Breaking Down The Love Songs From The Beatles

Breaking Down The Love Songs From The Beatles | Society Of Rock Videos

via The Beatles/YouTube

Their Creative Process

The Beatles will always be remembered as one of the few rock acts who were truly worth the hype. Even from the get-go, it was clear they were far from average and throughout the ’60s, they proved just how much they deserved their legendary status with every record. Their songs became the soundtrack of every teen and young adult at the height of Beatlemania and even decades later, their music remains the standard by which all others are measured.

Though they have dozens of musical masterpieces in their arsenal, one theme that’s ever present in every album and most singles is LOVE. After all, they were teenage boys with their signature moptop hair during their early years and it would be an antithesis to their clean-cut image if they immediately sang about sex and drugs. Also, their fanbase consisted mostly of young girls and that’s basically who they kept in mind when they penned their songs – at the beginning, at least.

Their debut single “Love Me Do” and its B-side “P.S. I Love You” were obviously written with a teen audience in mind. And unlike other popular love songs, The Beatles strayed away from writing about a particular woman or an actual person at the time. Instead, they referred to the lover simply as “YOU” and the narrator in the lyrics is always in the first person point of view. So in their songs, it would seem as though The Beatles were singing about YOU – the fan, the listener, the audience.
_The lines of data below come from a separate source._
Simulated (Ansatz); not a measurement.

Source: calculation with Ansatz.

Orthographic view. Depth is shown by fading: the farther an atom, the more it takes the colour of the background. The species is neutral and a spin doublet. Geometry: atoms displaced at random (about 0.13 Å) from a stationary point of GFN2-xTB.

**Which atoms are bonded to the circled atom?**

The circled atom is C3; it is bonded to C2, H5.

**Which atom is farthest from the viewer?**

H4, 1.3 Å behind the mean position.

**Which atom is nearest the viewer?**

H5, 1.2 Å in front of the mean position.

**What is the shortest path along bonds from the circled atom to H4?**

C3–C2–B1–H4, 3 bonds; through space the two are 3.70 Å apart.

With the arrival of their third studio album, “A Hard Day’s Night,” it marked a change in their songwriting. First off, all tracks were written by John Lennon and Paul McCartney. Second, LOVE this time wasn’t just about feelings particularly “Can’t Buy Me Love” where they touched upon the role of material things in a relationship. McCartney said, “The idea behind it was that all these material possessions are all very well, but they won’t buy me what I really want.”

On “Beatles for Sale,” they still sang about love but the record took on a darker and more somber route. It was no longer about rainbows and butterflies. In fact, five out of fourteen songs were about heartbreak. And on “Help!”, McCartney wrote the heart-wrenching and melancholy ballad “Yesterday” which was about the end of a relationship. It became their most covered song.

On “Rubber Soul,” sex became part of the picture with the upbeat “Drive My Car.” McCartney admitted that “‘Drive my car’ was an old blues euphemism for sex.” Then, “Revolver” showcased the band’s growth and maturity, musically and lyrically. But more than love, they now sang about taxes, sleep, and sex. But of course, it wasn’t without love songs.

Reaching their creative peak with “Sgt. Pepper’s Lonely Hearts Club Band,” they now have few tracks about love but in 1967, they dropped the non-album single “All You Need is Love” and in all the ways that matter, it became the ultimate love song especially amid the Summer of Love.

They further went beyond themes of love and romance with the “White Album”. John Lennon, finding new inspiration with his relationship with Yoko Ono, wrote “I Want You (She’s So Heavy)” for her. As George Harrison stepped out of the shadow of the Lennon-McCartney songwriting partnership, he brought his A-game with “Something” – a love song to his first wife, Pattie Boyd. And there’s “The End” which contains the iconic line “The love you take is equal to the love you make.”

Overall, love was a major theme in The Beatles catalog. Romantic love, desperate love, sexual love, and just love as a universal feeling – they were ever-present in their albums and singles. And it’s no wonder why those tracks have stood the test of time.